My artwork grows from ordinary past experiences and former daily life. To create art around these subjects, I tap into memories and I work from old black and white family photos and cherished artifacts. Strolling on a Sunday afternoon, gardening, dancing, and baking bread—portraits of simple people doing simple everyday things—those are my subjects.
Along with family, much of my art is influenced by my mother’s and my grandmother’s love of flowers and gardening. Usually, everything grew wild and was rarely manicured. The memories of hollyhocks and tiger lilies, vegetables and the grape arbor in her back yard often make their way to my art.
Many of my watercolor paintings typically begin with yupo paper (a plastic paper) and misking fluid; thus, areas of my sketch where I want to accentuate light or lines, are preserved under the misk. Next, I apply the paint with a small foam roller. In addition, to the roller, I might use a credit card, comb, dish scrubbing pad or some other implement that causes texture. Although I use a brush from time to time, I usually roll the watercolor on quickly and loosely from all directions with energy and spontaneity.
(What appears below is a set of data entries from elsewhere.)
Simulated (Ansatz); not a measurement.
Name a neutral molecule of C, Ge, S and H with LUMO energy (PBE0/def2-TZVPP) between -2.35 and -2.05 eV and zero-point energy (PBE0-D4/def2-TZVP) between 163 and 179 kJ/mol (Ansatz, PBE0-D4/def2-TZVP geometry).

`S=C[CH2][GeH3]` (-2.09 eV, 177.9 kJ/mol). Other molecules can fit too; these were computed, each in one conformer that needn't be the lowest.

Besides working with watercolor, I do drawings with charcoal and ink or I paint with acrylic or oil paint. Moreover, wool, silk and cotton fabric all make up some of my selected media. I particularly like to wet felt wool (wet felt wool is also called laminate or Nuno felting with pieces of silk). I also enjoy sewing.
Regardless of the selected medium or the chosen subject, my work values the recollections that I have of my family and all those childhood years that I spent with them. Mom, Dad, grandparents, aunts, uncles and the memories—they are all part of what I capture with my art.
TIME, THINK, TRAVEL: Capstone Exhibition.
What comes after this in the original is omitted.